In your example, "you" is not the direct object of "give", but the indirect object. The direct object is "the ability". In general, the direct object is the thing being acted on. An indirect object is usually someone or something receiving or benefitting from the action on the direct object. Like, "I gave the book to John." The verb is "gave". The direct object is "the book". This is the thing that is being given. The indirect object is "John". John is the person who is receiving the book.
All that said:
In many context there is no need for an indirect object because there is no one to "receive" anything. Like, "I ate my lunch." I didn't eat my lunch "to" someone, I just ate it.
It is often acceptable to let an indirect object be assumed or simply unspecified. Like, "Did you send grandma a Christmas card this year?" "Yes, I sent a pretty green one." In context, it is not necessary to say "I sent a pretty green one TO GRANDMA" because that can be readily assumed from the context.
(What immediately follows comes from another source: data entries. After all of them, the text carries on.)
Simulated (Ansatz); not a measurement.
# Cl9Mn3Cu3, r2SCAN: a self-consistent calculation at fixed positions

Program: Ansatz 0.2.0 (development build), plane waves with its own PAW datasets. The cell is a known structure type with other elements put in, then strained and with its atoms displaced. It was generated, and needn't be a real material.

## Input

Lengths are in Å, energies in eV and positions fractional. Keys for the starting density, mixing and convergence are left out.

Similarly, you can sometime leave out a direct object when it can be assumed. Like, "Would you like to make a donation to the Lonely Computer Geek Fund?" "Oh, I already gave." In this sort of construction, "gave" is a transitive verb, but we can omit the object because it can be inferred from context: it must be "a donation".
Some transitive verbs can also be used without an object when they are expressing a general action rather than a specific one. I suppose at this point you'd say the verb is now being used intransitively. Consider "to read". You can say, "I read World Magazine." That is, use it transitively to say that you read a specific document. Or you can say, "I like to read." In this case you're just talking about reading in general, not reading any one particular thing.